A Look at the Panerai Radiomir 42mm PAM 337

Shop Panerai Radiomir
Paul Altieri

There is a good case for calling Panerai Radiomir the first true dive watch. Although it doesn’t bear much resemblance to watches from the genre as we know them today, the original model was created explicitly for the Regia Marina, the Royal Italian Navy, in 1936. Their newly formed unit of underwater commandoes, called the First Submarine Group Command, needed a timepiece which could withstand the harshest conditions and, crucially, be as legible as possible in the murky depths.

Panerai was therefore the perfect manufacturer for the commission, as they had developed, 20-years previously, a new, highly luminous compound far brighter, longer-lasting and with better underwater adhesion than anything else on the market. Conceived by Guido Panerai, grandson of founder Giovanni, the paste contained a mix of radium-226 and zinc sulfide and was already being used by the Navy to illuminate gun sights. In fact, Guido had named his invention after the Italian words for ‘Radium’ (Radio’) and ‘sight’ (‘mire’) to give us Radiomir.

Seeing no need to mess with a good description, the watch Panerai devised for the Navy also took the same name; a feat they repeated in 1955 when they came up with another, safer luminous substance; Luminor.

Panerai PAM 337

Key Features

– unveiled in 2010
– flat construction and wire lugs
– 60-hour power reserve
Click here to learn more about the Panerai Radiomir

The PAM 337 is for the Hero

PAM 337
The PAM 337 is a great watch with a highly legible dial created for the military.

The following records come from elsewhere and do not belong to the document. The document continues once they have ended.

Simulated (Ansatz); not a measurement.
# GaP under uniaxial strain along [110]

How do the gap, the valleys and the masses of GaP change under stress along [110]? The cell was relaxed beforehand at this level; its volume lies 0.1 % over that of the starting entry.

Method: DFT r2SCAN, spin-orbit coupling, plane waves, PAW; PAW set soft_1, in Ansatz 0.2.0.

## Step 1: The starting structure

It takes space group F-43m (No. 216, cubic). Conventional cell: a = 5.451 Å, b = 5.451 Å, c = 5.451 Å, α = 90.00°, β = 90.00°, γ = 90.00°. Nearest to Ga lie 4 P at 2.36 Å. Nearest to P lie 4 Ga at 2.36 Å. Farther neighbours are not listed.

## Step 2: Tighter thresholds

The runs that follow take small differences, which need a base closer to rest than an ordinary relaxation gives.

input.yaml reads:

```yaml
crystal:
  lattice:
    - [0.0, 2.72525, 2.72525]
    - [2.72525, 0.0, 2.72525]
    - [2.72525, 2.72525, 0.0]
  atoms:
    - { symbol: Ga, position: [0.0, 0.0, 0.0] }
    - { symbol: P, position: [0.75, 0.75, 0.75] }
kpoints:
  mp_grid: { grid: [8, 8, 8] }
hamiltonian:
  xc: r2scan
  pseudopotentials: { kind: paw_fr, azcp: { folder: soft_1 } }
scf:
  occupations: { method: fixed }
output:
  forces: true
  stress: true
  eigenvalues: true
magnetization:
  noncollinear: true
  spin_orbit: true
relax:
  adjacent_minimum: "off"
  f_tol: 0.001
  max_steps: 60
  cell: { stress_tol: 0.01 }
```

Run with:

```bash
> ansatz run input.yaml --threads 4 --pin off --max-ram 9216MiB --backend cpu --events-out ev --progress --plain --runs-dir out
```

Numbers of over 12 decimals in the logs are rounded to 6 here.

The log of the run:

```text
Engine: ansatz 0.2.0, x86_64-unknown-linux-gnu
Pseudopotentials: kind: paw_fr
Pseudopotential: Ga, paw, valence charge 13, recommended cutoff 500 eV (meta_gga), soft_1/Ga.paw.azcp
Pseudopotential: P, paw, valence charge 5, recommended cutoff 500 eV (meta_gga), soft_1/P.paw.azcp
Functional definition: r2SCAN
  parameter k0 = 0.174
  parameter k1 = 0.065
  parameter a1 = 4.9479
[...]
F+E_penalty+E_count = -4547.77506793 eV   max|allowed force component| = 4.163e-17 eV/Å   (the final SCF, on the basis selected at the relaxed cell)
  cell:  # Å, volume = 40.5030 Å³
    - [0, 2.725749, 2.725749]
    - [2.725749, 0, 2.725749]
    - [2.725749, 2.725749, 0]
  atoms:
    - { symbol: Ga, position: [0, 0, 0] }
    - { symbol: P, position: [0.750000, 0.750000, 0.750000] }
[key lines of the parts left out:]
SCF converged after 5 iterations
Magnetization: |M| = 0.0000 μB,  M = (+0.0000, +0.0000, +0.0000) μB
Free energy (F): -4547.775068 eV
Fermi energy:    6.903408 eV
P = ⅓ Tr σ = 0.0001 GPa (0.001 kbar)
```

The first of the Radiomir models had much to thank another legendary watchmaker for. In their search for the toughest housings, capable of surviving plunges to great depths, Panerai naturally wound up knocking on Rolex’s door. Their invention of the waterproof Oyster case in the 1920s had transformed the image of the wristwatch completely, and Rolex were now able to supply Panerai with enormous 47mm steel versions with wire loops soldered top and bottom to hold a strap. These pieces, which would go on to be designated ref. 2533 when they went into production, were powered by the Cal. 618 – a large pocket watch movement, again supplied by Rolex, built for them by Cortebert.

Panerai’s contribution was the dial, a high contrast, minimalist affair without numerals, just small batons at the 3, 6 and 9, a double baton for the 12 and small dots for the rest. But with their patented lume painted on, the watch had an unsurpassed legibility in even the darkest conditions. A few years later and Panerai devised their now-famed Sandwich dials, consisting of two plates, one on top of the other, with the lower plate holding the luminous Radiomir paint and the upper one with the indexes stenciled out to let it shine through.

More upgrades followed, with the hour markers at the cardinal points replaced with huge Arabic numerals and long batons for the others, a design which is now archetypal Panerai. Rolex also improved on the cases, milling them from a single block of steel which incorporated the lugs for more strength. These examples became the ref. 6152/1.

Designing the PAM 337

PAM 337
The Panerai PAM 337 was intended to be worn on a wetsuit.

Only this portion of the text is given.